Last modified August 16, 2018

The Giant Swarm On Premises Architecture

Giant Swarm’s Architecture is split into two logical parts, one being the Control Plane and the other being multiple Tenant Clusters. We prefer running on bare metal machines, but can also work with virtualized infrastructure (e.g. VMWare) in case nested virtualization is possible.

We require VPN and SSH access to all machines, as well as outbound Internet connectivity from the machines (this can be limited to a few targets), to download images of various forms to automatically build and update the cluster. All machines are to be configured with one PXE Boot network and a production network (separate VLANs). The machines will be started by us via an ILO-Interface, to boot from the PXE Boot Server in the network for bootstrap, and then restart into the production network.

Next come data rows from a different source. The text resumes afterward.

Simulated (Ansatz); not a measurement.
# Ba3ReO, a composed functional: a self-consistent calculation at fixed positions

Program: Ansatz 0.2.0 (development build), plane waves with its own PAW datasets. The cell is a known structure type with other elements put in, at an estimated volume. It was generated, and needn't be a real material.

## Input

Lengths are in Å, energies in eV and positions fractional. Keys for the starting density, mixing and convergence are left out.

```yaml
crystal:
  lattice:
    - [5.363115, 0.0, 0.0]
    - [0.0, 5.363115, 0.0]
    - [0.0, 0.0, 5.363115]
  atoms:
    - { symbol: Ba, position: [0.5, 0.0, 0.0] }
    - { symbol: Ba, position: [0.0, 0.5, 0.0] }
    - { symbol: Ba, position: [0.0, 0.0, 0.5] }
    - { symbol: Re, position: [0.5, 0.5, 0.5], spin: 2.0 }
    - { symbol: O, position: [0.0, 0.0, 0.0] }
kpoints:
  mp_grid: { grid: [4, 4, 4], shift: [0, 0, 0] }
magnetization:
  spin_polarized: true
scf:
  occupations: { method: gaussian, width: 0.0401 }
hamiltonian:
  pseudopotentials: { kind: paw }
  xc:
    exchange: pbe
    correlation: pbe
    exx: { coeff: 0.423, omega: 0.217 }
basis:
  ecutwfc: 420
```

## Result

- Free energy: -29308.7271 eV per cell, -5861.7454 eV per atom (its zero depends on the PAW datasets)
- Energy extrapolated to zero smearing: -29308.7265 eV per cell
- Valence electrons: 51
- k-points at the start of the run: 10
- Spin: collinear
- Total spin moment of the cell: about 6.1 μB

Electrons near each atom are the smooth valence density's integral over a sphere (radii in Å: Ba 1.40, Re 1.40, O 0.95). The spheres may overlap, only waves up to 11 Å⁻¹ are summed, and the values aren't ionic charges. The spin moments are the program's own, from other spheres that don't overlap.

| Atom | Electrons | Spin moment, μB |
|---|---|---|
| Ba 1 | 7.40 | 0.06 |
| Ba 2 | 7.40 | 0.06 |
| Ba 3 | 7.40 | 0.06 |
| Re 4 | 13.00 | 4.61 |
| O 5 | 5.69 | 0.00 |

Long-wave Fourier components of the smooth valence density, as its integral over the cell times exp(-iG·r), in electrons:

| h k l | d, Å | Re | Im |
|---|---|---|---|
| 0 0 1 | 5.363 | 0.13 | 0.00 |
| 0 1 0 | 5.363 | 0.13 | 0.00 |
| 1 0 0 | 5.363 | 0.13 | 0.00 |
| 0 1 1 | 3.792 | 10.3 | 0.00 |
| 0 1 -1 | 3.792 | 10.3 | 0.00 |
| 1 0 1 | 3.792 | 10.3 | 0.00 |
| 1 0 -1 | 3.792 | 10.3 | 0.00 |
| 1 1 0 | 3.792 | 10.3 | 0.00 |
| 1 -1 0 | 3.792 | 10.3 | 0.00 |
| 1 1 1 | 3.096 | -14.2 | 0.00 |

Giant Swarm On Premises Control Plane

On Premises Control Plane Architecture

Think of the Control Plane as the Giant Swarm team’s Kubernetes Cluster. The worker nodes are where your Tenant Clusters will end up on, controlled by our kvm-operator running inside the Control Plane. The above diagram shows our PoC setup in that keeps the Control Plane (including monitoring) on 3 machines. Based on the amount and sizes of Tenant Clusters, we recommend having distinct monitoring machines once we go into production. We further recommend having at least 5 worker machines. Any additional machines will also be set up as worker nodes and made available for Tenant Clusters to be used by end users.

We access all machines, as well as the Kubernetes API of the Control Plane, through VPN (and optionally via a Bastion host). We connect your load balancer for access to the Giant Swarm API, Happa, and our Monitoring, optionally adding your Identity Management System for authentication. Traffic towards all Tenant Clusters is routed via the Control Plane first, as it knows where exactly all the Tenant Clusters are at any point in time.

Giant Swarm On Premises Tenant Cluster

On Premises Tenant Cluster Architecture

Via the Giant Swarm API, our CLI, or our Web interface, you can start Tenant Clusters of different sizes. You choose the amount of vCores and RAM you want per Node of your Tenant Cluster and press “Create Cluster”. A few minutes later your cluster will be ready to use. It will be running on the Worker Nodes of the Control Plane, within KVM VMs networked together through a Flannel network. Each Tenant Cluster is separated from the other Tenant Clusters by a flannel VXLAN bridge. Inside of that bridge, the containers are networked with Calico BGP.

Access to the K8s API goes through the Control Plane. We can connect your Load Balancer for Ingress access. This Load Balancer can be either statically configured with healthchecks or controlled via API. Depending on the data center setup, there are different options that need to be evaluated.

Service Architecture

Service Architecture

To make your life easier, we have developed a lot of different services within our Control Plane that allow both our operations team and you as users of our API and interfaces to easily manage Kubernetes clusters. Most of these services should be self explanatory.

We have three main parts:

  • Core Infrastructure Services
  • Infrastructure Monitoring (used by Giant Swarm)
  • Tenant Clusters running your application workloads